You want to demonstrate that you are Startup Team 1. In order to do that, you need to be able to show you’ve made meaningful progress in the critical startup areas — Customers, Revenue, Team, and Product.  

You may have other areas where you’ve made progress and by all means, strut your stuff with those other metrics. But those are the four that tend to make startups stand out the most and demonstrate a valid business model.

Potential Customers

 Customers are perhaps the best way to measure traction, however explaining how committed they are is what really matters. You want to articulate how you are reaching the target audience and what friction they had to overcome to use your product (money, signup path, time invested, etc).

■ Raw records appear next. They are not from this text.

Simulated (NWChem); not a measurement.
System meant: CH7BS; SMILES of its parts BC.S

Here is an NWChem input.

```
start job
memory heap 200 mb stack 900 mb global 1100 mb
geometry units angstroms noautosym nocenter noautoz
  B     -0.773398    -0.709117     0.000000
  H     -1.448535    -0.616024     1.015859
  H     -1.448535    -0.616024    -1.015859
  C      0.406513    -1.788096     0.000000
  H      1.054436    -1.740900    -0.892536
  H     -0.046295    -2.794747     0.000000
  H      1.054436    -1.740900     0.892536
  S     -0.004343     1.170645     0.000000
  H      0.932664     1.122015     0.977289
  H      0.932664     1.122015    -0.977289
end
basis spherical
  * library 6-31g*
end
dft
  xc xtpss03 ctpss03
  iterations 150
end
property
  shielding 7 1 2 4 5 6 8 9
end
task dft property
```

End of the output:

 Customer Traction Example

 Founder: "We've been signing up customers nonstop through our social media marketing!  Every person that tastes our pizza thinks it's amazing and comes back for more! We're building a really solid reputation."

Investor: "Great! How much are you charging?"

Founder: "Well, we give it away for free..."

Investor: "Oh, I think that tidbit matters." 

The best kind of business traction.

Your Customers are the ultimate validation tool. There is no greater evidence of traction than customers. Anyone can argue the value of your idea, but that argument stops with customers.

You want to put your idea and product in front of customers as fast as you can so you can show that real people have an interest in the product. Aside from demonstrating business traction, it also gives you a sense of whether your product is the right fit for the market.

 When articulating customer traction, be very specific about how you acquired those customers, who they are, and how they reacted to the product. Investors are going to use those cues to build a case in their heads for how more of that activity can scale the business to the next stage.

Use Multiple Customer Stages

One mistake that is often made is calling “customers” by a single action, such as just those who have paid for the product. That’s typically too myopic of a view to use since customer interest exists at many levels prior to a sale.  

Think about how the following cases to see how different perspectives can be applied to what traction means and how we measure traction:

  • Clicked an Ad - social media follower with interest in your concept.

  • Signed Up for Newsletter - Registered users who wants to hear from you again.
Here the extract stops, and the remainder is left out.